Osborne: the axe falls

May 16, 2011, 1:11 AM GMT+0

Wednesday, October 20th, has long been billed as the most important date in the political calendar since the election. But it may turn out to be the most significant date in the whole life of the Coalition Government. The announcement by George Osborne, the Chancellor of the Exchequer, of the most radical cuts in public spending for eighty years is likely to determine the fate of the economy, of the Government itself and will affect the lives of virtually everyone. But were his decisions right for the economy? And were they fair?

The aim of the package was clear enough. It was to cut Britain’s record peacetime government deficit. That deficit is largely the result of the deep recession we have just been through and which saw the country’s output fall by 6%. But it is the Government’s case that even before the recession hit us, the previous government had racked up far too big a ‘structural’ deficit – one which does not disappear when economic growth revives – and it is this they wish to eliminate over the next four years.

Everyone agrees that the deficit cannot be left as it is. The danger with such a huge borrowing requirement is that lenders start to worry whether governments will be able to pay the money back and so insist on higher interest rates on the money they lend. Higher interest rates then stifle growth. This is what has happened to Greece and Ireland and the Chancellor’s main aim has been to avoid the same happening here. That is what he meant when he told MPs: ‘Today is the day when Britain steps back from the brink, when we confront the bills from a decade of debt. It is a hard road but it leads to a better future.’

His critics, however, say that to talk of being on the brink of bankruptcy is absurd and challenge him, not so much for wanting to cut the deficit, but for cutting so deeply and doing it so quickly. The charge against his economics is that he is being too ambitious and risks being self-defeating.
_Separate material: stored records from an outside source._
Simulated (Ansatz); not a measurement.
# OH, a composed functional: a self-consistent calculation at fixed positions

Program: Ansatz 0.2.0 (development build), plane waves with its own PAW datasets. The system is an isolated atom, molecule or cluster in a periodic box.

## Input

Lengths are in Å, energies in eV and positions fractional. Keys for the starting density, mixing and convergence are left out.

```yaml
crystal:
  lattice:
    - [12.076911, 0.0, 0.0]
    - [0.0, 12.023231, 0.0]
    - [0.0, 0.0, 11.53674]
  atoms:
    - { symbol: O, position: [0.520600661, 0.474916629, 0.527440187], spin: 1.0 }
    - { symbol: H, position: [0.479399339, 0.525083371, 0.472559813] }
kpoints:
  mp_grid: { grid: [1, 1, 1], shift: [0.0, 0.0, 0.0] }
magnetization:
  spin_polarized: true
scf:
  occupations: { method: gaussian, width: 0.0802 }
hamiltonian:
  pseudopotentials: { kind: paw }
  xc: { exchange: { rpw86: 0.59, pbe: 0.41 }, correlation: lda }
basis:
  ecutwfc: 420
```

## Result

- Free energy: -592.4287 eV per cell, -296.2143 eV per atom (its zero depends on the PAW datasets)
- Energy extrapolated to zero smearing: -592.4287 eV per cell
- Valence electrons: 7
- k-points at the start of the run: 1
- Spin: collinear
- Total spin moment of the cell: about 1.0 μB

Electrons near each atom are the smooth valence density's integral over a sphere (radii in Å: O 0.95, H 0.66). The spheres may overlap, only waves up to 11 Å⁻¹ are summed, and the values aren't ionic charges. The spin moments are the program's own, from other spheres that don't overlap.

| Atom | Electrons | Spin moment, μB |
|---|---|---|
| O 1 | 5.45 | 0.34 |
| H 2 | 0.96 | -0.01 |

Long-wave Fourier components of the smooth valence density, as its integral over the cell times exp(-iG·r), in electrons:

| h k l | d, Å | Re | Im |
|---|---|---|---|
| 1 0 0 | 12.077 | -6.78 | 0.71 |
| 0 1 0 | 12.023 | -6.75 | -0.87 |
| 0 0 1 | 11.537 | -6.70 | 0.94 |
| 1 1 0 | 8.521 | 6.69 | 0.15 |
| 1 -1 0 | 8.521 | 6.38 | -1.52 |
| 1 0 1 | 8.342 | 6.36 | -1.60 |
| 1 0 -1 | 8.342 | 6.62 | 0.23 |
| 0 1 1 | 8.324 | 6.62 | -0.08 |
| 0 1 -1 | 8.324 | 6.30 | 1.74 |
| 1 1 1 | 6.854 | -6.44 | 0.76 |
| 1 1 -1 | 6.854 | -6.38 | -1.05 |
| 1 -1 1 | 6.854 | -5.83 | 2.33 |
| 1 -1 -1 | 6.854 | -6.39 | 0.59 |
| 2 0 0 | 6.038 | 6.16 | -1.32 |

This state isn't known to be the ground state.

The Chancellor’s plan involves cutting £81bn out of public spending over the next four years. Around 490,000 public sector jobs are expected to go. His critics argue that this will have a devastating effect in cutting demand in the economy just when the recovery is faltering anyway. The critics’ case is that even though there may (or may not) be a case for reducing public spending in the long term, this is absolutely not the time to be doing it.

Their case is that it might be a gamble worth taking if the rest of the world were booming. Then we might expect that jobs lost in the public sector would be offset by more jobs in our export industries as we sold more of our goods to a world still keen to spend. But that’s not the situation we find ourselves in. Everyone else is hunkering down too so it’s far from clear who could pick up the slack created by the spending cuts. The effect of them, therefore, can only be to check growth, raise unemployment, increase public spending in order to pay for the unemployed and so increase the deficit itself. That’s why they claim it is self-defeating.

Mr Osborne has no truck with this argument. He is confident that the private sector will be able to pick up the slack and create more jobs. And he says that any problems with demand faltering can be met by the Bank of England’s control of monetary policy. Although interest rates are already virtually zero the Bank still has the power to increase ‘quantitative easing’, essentially printing more money. And if the worst came to the worst and economic growth did start to falter then, he argues, that is just the time when financial markets need to be reassured that at least the Government’s finances are in order. So, as he insisted on the Today programme this morning, there is no Plan B.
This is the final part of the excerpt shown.